Category Archives: Saxon mythology

The Way of Wyrd by Brian Bates is a magical book that captures the ancient spirit of pagan Saxons, even if it may not be entirely authentic


Over the past couple of years I’ve occasionally seen mention of a book called THE WAY OF WYRD by BRIAN BATES on sites such as Facebook and other online forums. It was one such prompting that motivated me to investigate what this book is about. I was surprised to discover it was published 30 years ago in 1983.

After reading The Way of Wyrd, I can understand its enduring popularity and the fond and even reverential praise it garners from fans.

This is a fictional tale centered on Anglo-Saxon pagan spiritual teachings and mythology. The year is 674 A.D. It tells the story of a Christian monk from England who is sent to some location on the European mainland so that he can study the gods of the Saxons. His purpose is what was always the purpose of Christians of that era – to find out just enough about the ancient pagan systems so that they could wipe it out and displace it with Christianity.

The young monk who gets the assignment is the humble and meek Wat Brand. Shortly after arriving in Saxon territory, he meets a shaman of extraordinary wisdom and power. This Saxon sorcerer, Wulf, immediately agrees to teach brand everything he can about the power of the pagan gods and spirits. The book plays out as a kind of master-student series of lessons in Saxon spirituality.

There is a spectacular amount of magical activity among the blissful natural setting of an unspoiled European forest. This combination of magic couched within skillful descriptions of sparkling rivers, pungent green forests and dramatic mountain landscapes appeals to those of us who long for an increasingly lost, pristine planet — long before earth was tainted by the pollution and ravages of the Industrial Age.

Either by design or by accident, the author benefits from the aura of J.R.R Tolkien. He chooses to call the land of the Saxons “Middle-Earth” which leverages the magic of The Lord of Rings. It’s true that Tolkien didn’t exactly invent the term Middle Earth, but he might as well have. Tolkien was the first to popularize Middle Earth as a modern description for what the ancients referred to as Midgard, Middenheim, Manaheim, or Middengeard.
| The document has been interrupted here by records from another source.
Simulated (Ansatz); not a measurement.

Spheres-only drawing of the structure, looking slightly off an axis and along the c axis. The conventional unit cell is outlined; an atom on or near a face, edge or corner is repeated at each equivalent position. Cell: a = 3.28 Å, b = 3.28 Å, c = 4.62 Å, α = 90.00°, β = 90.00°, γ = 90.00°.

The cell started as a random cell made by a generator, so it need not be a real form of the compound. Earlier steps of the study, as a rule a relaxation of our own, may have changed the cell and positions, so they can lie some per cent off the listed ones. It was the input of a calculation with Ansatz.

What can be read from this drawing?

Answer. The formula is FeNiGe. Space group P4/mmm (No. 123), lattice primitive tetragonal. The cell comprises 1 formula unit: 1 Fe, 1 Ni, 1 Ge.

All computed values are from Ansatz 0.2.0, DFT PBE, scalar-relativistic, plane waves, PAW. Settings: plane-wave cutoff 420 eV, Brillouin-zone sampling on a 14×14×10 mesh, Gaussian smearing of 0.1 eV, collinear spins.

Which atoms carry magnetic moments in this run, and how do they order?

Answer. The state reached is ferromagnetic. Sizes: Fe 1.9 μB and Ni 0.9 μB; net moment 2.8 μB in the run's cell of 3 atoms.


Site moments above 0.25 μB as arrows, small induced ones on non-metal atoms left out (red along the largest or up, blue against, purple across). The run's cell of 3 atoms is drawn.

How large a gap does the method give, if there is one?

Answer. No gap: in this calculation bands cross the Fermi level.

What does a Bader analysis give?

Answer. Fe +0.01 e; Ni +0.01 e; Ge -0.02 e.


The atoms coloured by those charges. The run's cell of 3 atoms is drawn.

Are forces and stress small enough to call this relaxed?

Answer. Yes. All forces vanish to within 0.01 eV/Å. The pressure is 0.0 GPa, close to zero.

Tolkien first encountered the term in 1914 when pouring over rare fragments of centuries old documents. He found this line by the Anglo-Saxon poet Cynewulf:

Éala éarendel engla beorhtast / ofer middangeard monnum sended.

Which translates to:

Hail Earendel, brightest of angels / above the middle-earth sent unto men.

Before Tolkien, no one was using Middle Earth as a popular description of pre-Chrisitian Europe, but now it’s fair game for all.

Brian Bates

While I enjoyed nearly every page of The Way of Wyrd and give it my top recommendation, I think the criticisms of how Saxon spirituality is portrayed are fair. Many question the authenticity of the presentation. The Way of the Wyrd reads as much (or more) like a modern New Age conception of magic as it does a scholarly documentation of what the pagan Saxons actually believed and practiced.

In the introduction of the book, Bates makes a strenuous case that his work is a faithful and accurate rendering of Saxon magic. He says his narrative is based on a 1,000-year-old manuscript written by a Christian monk who serves as the model for his character Wat Brand. He also sites a lengthy bibliography of resources.

But I say, no way. Granted, I’m not an expert in pagan spiritual practices, but my strong impression here is that the author granted himself copious poetic license and overlaid much of this with his own modern interpretations.

Also – the structure of the narrative is one that is tried, true and familiar – the story plays out as a series of lessons between master and student, the same vehicle that Carlos Castaneda used to churn out his best-selling (and phony) series of tales of a sorcerer and his apprentice. Richard Bach also used this structure in Illusions – as did many other authors – all of which hearken back to the Platonic dialogue developed in ancient Greece.

There’s nothing wrong with adopting this formula; it’s just that, Brian Bates is obviously a crafty writer who knows how to write a crowd-pleasing yarn – leverage a little Tolkien, execute the tale with a time-tested formula, and take as many liberties as you need to make the information appeal to a modern New Agey audience.

Good for him, I say, because we’re all winners. The Way of Wyrd is a beautiful book which has bolstered interest in the ancient pagan beliefs of Northern Europe – and those beliefs were more sane and sound than what passes for modern mainstream religion today.